Feature #1234: Avoid sender-side copy for large contiguous messages. API for charm and converse layers
Zero-copy send support for the netlrts machine layer
In the netlrts machine layer, it's pretty easy to stream data from an arbitrary address to a remote recipient on request. We can use this to implement zero-copy sends for the memory footprint reduction, and to take copying time overhead off the worker threads and onto the comm thread.
#7 Updated by Nitin Bhat 3 months ago
- Status changed from New to In Progress
The current netlrts layer (UDP) in machine-eth.c sends a Datagram header with every packet it sends.
For every packet, it creates a header at (char *ptr - DGRAM_HEADER_SIZE) and sends it over. The receiver uses the packet information to assemble packets together.
I am guessing that we’re able to use the DGRAM_HEADER_SIZE bytes before the packet ptr because of two reasons:
1. We know that the previous packet has been delivered? (using acks)
2. It is the Charm++ owned copied buffer and free from user intervention and will be freed after the message send.
But, if we’re to send a user buffer using this scheme, how do we send a header with every packet? (as we can’t touch it to send the header info at a negative offset)

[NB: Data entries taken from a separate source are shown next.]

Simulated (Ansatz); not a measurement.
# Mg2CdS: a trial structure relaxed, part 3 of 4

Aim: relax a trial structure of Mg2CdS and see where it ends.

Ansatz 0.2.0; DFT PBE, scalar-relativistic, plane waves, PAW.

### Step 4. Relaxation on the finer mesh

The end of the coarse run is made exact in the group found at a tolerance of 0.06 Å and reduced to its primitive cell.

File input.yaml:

#8 Updated by Phil Miller 3 months ago
- Tags changed from #rdma to #rdma, #netlrts, #lrts, #machine-layers
We could do the packetization in a set aside buffer that we copy the user's data through as we send it. The key is to tightly constrain the size of that buffer, making it just large enough to get full network bandwidth. If the packet injection is synchronous, then that buffer only needs to hold 1 packet.